Deleted document count very high compared to the actual count of documents in the index

ES version: 7.5
Number of shards: 5
Number of replicas: 4

We have a use case, where we have a lot of updates happening to the document (location updates).
So every update is deleting and creating a new document in the background.

At a point, the actual records was ~70k whereas the deleted count went beyond 40 million and the query times were linearly related to this. Query times went from ~100ms to 3seconds due to this.

Another observation made, after around 12 hours this count comes down to about 4 million (which is still huge). Do we have any configuration setting where we can do this deletion/merge of segments more frequently to have the deleted docs count under control.

Thanks in advance

Hey,

this sounds like a high count indeed. A couple of questions. Do you have any long running scroll searches/snapshots going on, that require certain files to be held open? You can also check using lsof if there are files marked as deleted but still held open by the Elasticsearch process. You can use the node stats to check for any open search contexts. And also check the indices part of that output.

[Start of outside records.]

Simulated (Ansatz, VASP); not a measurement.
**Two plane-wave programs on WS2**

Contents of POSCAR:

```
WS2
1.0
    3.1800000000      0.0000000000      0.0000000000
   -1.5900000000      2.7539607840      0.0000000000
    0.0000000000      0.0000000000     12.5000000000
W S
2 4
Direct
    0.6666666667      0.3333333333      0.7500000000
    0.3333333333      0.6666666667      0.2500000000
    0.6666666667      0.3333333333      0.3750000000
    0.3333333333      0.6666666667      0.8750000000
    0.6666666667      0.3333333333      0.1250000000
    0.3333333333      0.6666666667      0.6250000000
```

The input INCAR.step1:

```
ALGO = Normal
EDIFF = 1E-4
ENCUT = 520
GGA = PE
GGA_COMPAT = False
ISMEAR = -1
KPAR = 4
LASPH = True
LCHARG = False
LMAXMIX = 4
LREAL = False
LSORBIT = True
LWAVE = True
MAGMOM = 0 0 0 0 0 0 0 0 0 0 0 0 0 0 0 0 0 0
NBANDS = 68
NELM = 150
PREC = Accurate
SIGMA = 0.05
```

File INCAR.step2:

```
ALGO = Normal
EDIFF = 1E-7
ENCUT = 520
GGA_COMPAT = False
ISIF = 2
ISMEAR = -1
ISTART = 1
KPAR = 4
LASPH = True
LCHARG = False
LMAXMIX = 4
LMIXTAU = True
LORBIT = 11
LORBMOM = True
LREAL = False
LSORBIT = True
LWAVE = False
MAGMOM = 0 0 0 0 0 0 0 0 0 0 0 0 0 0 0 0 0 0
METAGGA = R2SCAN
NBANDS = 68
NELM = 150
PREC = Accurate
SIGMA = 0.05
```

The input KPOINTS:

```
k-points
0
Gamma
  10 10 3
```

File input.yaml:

Have you tweaked any Elasticsearch configuration? GC collection or merging options?

Also, what version are you running on exactly? About how much data are we talking when you only consider the 70k documents?

--Alex

@spinscale, thanks for responding. Please find answers to your queries below:

Do you have any long running scroll searches/snapshots going on, that require certain files to be held open?
-- We do have scroll queries in place (which will soon be replaced with paginated queries), but they are not long running. At one point in time we might see around 100 scroll queries happening. Also, we have increased the maximum open scroll contexts to 10000 .

You can also check using lsof if there are files marked as deleted but still held open by the Elasticsearch process. You can use the node stats to check for any open search contexts. And also check the indices part of that output.
--- Below is the output for the index stats (we have a 11 node cluster):

   "docs": {
        "count": 384139,
        "deleted": 8980155
    },
    "search": {
        "open_contexts": 36719,
        "query_total": 151414443,
        "query_time_in_millis": 585255876,
         "query_current": 10,
        "fetch_total": 132808243,
        "fetch_time_in_millis": 80296130,
        "fetch_current": 4,
        "scroll_total": 87969990,
        "scroll_time_in_millis": 2913045740496,
        "scroll_current": 36719,
        "suggest_total": 0,
        "suggest_time_in_millis": 0,
        "suggest_current": 0
    }

In the above result, the count is including all 5 shards

Have you tweaked any Elasticsearch configuration? GC collection or merging options?
-- We did not tweak any of the above configurations. Although we did reduce the node query cache from 10% of heap (16 GB heap) to 5 mb. This is because our search results constantly change as we do a radial search to get the list of people within a radius & the location of the people are changing constantly. Hence, we did not find the need to have a high query cache which had a very high miss rate.

Also, what version are you running on exactly? About how much data are we talking when you only consider the 70k documents?
-- We are running on ES 7.5 (recently moved to a this version, previously on 2.4). Data is not huge. Currently, we have 77,223 documents with a size of 1.74 GB
Adding to this, the size of documents was much lesser in ES 2.4 compared to ES 7.5. In ES 2.4, the total size for 75k docs was only ~50 MB, but, this is too high in the new version. Were there any changes with respect to this?

We have around 12 fields in the index - one of which is a geo_point location, one is a nested object with keyword fields & others are text fields.
The nested object looks something like this:

"outer_field": {
   "type": "nested",
    "properties": {
          "inner_field_1": {
               "type": "keyword"
           },
          "inner_field_2": {
              "type": "keyword"
          }
     }
}

Now that is interesting, you do have a lot of open scroll contexts. What are you using these searches for and why cant you use a regular search? Also, can you make sure you are clearing your scrolls?

See https://www.elastic.co/guide/en/elasticsearch/reference/7.6/search-request-body.html#request-body-search-scroll - also how to clear a scroll.

@spinscale , thanks for that.
We are already in the process of moving away from scroll (it is a work in progress) as it does not suit our real time search requirement.

And when you say clear scrolls, do you mean clear it after completion of a query? Or do a time to time cleanup of all scrolls?

Also, any help regarding the huge size of docs in ES 7.5 compared to ES 2.4?

And, is the high deleted document count because of the usage of scroll?

I meant after finishing your searches, as part of the tool that is doing the search. They should also auto-expire, unless you have specified a high timeout? What is the scroll timeout set to?

I suppose that the high document count stems from unclosed scrolls.

@spinscale
We have the scroll parameter set as 3s.